20 Things You Need In A New Leader

Is it time for a change in your organization?

20-things-you-need-in-a-new-leader

Perhaps we don’t really “need” a new leader. Maybe we just really “want” it. Do you ever feel that way?

Change is inevitable. I know, that is so cliché. That doesn’t make it any less true. Leadership change is often needed when organizations have plateaued, been through a crisis, or leaders have taken themselves out of the picture for various reasons. In each of those cases, someone must take a hard look at the organization and the needs of all the parties concerned and select another leader.

What are some things that an organization should consider in selecting a new leader? Consider with me the following as a partial list of key skills, abilities, traits, or tendencies. It is not an exhaustive list by any stretch. But it may spur some thoughts and ideas as an organization moves forward with seeking and selecting new leadership.

They must possess Leadership Abilities– This one almost goes without saying. When selecting a leader, make sure they have demonstrated leadership somewhere and some place before you bring them into your organization.
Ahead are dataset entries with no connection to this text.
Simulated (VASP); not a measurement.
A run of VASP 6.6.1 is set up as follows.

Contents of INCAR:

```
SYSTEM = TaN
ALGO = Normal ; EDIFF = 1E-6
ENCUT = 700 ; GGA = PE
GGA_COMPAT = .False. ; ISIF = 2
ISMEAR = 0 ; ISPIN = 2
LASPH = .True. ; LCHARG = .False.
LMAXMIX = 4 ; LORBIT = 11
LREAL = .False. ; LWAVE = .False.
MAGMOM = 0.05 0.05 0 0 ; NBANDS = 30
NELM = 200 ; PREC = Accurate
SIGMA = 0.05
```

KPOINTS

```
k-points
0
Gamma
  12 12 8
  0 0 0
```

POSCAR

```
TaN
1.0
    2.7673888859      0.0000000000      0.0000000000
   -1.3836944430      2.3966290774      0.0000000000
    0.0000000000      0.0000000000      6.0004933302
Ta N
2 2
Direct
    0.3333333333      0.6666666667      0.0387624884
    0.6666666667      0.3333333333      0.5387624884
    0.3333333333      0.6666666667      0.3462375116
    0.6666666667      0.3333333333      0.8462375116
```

They Must Demonstrate Past Performance / Results – When searching for a new leader, do your research. Check out the leadership candidate. Has he/she demonstrated strong leadership in the past? Do they get results?

They Must Realize That They Are Part of Something Bigger – Each of us is a part of a much larger organization. And we should consider that we are building something that is larger than our local organization and it should fit well with the larger organization.

They Must Show That They Have Learned From Past Mistakes – Everybody makes them. How does the leadership candidate show that they have learned from mistakes made in the past?

They Must Show That They Can Fit Within the System or Personality of the Organization – Does the candidate mesh with the organization’s overall system or personality? If not, you are destined for conflict.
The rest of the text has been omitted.